Time Complexity: Bottom View of Binary Tree

O(n)

Understanding Time Complexity

We want to understand how the time needed to find the bottom view of a binary tree changes as the tree grows.

How does the number of nodes affect the work done to get the bottom view?

Scenario Under Consideration

Analyze the time complexity of the following code snippet.


func bottomView(root *Node) []int {
    if root == nil {
        return []int{}
    }
    queue := []Pair{{root, 0}}
    hdMap := map[int]int{}
    for len(queue) > 0 {
        p := queue[0]
        queue = queue[1:]
        hdMap[p.hd] = p.node.data
        if p.node.left != nil {
            queue = append(queue, Pair{p.node.left, p.hd - 1})
        }
        if p.node.right != nil {
            queue = append(queue, Pair{p.node.right, p.hd + 1})
        }
    }
    // Extract bottom view from hdMap
    return extractBottomView(hdMap)
}

This code uses a breadth-first search to visit each node once, tracking horizontal distances to find the bottom view.

Identify Repeating Operations

Identify the loops, recursion, array traversals that repeat.

Primary operation: The for-loop that processes each node in the queue once.
How many times: Exactly once per node in the tree (n times).

How Execution Grows With Input

As the number of nodes (n) increases, the loop runs once for each node.

Input Size (n)	Approx. Operations
10	About 10 visits and updates
100	About 100 visits and updates
1000	About 1000 visits and updates

Pattern observation: The work grows directly with the number of nodes; doubling nodes roughly doubles the work.

Final Time Complexity

Time Complexity: O(n)

This means the time to find the bottom view grows linearly with the number of nodes in the tree.

Common Mistake

[X] Wrong: "The time complexity is more than linear because we update the map multiple times for the same horizontal distance."
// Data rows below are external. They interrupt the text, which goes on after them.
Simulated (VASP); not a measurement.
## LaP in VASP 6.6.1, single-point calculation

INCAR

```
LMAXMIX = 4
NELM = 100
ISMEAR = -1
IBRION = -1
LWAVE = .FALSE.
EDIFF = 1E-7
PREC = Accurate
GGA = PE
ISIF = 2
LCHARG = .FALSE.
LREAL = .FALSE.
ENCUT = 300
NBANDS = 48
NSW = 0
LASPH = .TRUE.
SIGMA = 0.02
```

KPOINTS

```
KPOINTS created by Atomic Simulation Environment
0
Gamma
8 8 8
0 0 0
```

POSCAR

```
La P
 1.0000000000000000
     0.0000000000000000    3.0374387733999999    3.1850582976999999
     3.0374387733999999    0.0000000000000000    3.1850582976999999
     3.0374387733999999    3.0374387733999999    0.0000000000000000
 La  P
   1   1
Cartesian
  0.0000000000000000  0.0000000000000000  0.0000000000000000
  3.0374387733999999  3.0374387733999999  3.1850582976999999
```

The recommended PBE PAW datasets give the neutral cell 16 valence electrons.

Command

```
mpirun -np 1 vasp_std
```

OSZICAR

[OK] Correct: Each node is processed once, and map updates happen inside that single pass, so total operations still scale linearly with nodes.

Interview Connect

Understanding this linear time complexity helps you explain efficient tree traversals and map usage clearly, a skill valued in many coding challenges.

Self-Check

"What if we used a depth-first search instead of breadth-first search? How would the time complexity change?"